“With a grimy towel, another troll is making a show of wiping your windscreen so you’d have to hand over some coins while the traffic stalls. You blow your horn preemptively to tell him you’re not interested. And, as he spits on the tyre, shuffling menacingly before he moves on, you suddenly see how little ‘revolution’ has affected the ugliness that while not necessarily brought about, was definitely uncovered by Sadat.
You see it in the pollution and the garbage, the pointless and hopeless rush, the hawk- and leech-like behaviour of peddlers, the impossibly inconsiderate attitude of drivers to one another, the chaos, the deafening microphones playing bad shaabi and Quran, the ultimate paralysis of motion.
It’s ugliness that Mubarak – busy managing terrorists, then hogging the yield of slow privatisation à la crony capitalism – made no effort to control. But had he done, would it have made much difference?”
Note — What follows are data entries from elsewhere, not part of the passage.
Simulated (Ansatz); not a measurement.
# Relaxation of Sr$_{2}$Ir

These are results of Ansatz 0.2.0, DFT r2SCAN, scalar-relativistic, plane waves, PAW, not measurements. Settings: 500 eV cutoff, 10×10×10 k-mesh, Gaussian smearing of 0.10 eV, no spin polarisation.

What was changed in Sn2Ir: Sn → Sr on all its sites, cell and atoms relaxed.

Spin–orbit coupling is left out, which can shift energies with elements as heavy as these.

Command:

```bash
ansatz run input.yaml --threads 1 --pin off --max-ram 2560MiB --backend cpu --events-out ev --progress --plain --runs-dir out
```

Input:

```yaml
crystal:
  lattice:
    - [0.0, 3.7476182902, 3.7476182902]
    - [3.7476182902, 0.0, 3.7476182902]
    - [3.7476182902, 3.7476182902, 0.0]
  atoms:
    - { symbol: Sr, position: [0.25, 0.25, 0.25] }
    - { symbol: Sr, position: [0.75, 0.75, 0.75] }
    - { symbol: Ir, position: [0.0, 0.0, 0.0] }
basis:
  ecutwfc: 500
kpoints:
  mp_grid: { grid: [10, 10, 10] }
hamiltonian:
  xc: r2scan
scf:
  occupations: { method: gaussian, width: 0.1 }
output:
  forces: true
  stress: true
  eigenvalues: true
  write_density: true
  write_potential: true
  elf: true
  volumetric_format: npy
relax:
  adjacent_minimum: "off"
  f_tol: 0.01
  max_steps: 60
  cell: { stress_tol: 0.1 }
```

Beyond the thrill of the play and Noor Theater’s wonderful production, I was equally impressed by how several quality institutions had come together to offer the public this reading and the illuminating discussion that followed. The Martin Segal Theater Center, at the Graduate Center of the City University of New York, hosted the event, under the able leadership of executive director Frank Hentschker. The English translation of the play and its first production in Beirut a few months ago largely reflected the work of two professors at the American University of Beirut – Robert Myers and Sahara Assad – along with Nada Saab at the Lebanese American University.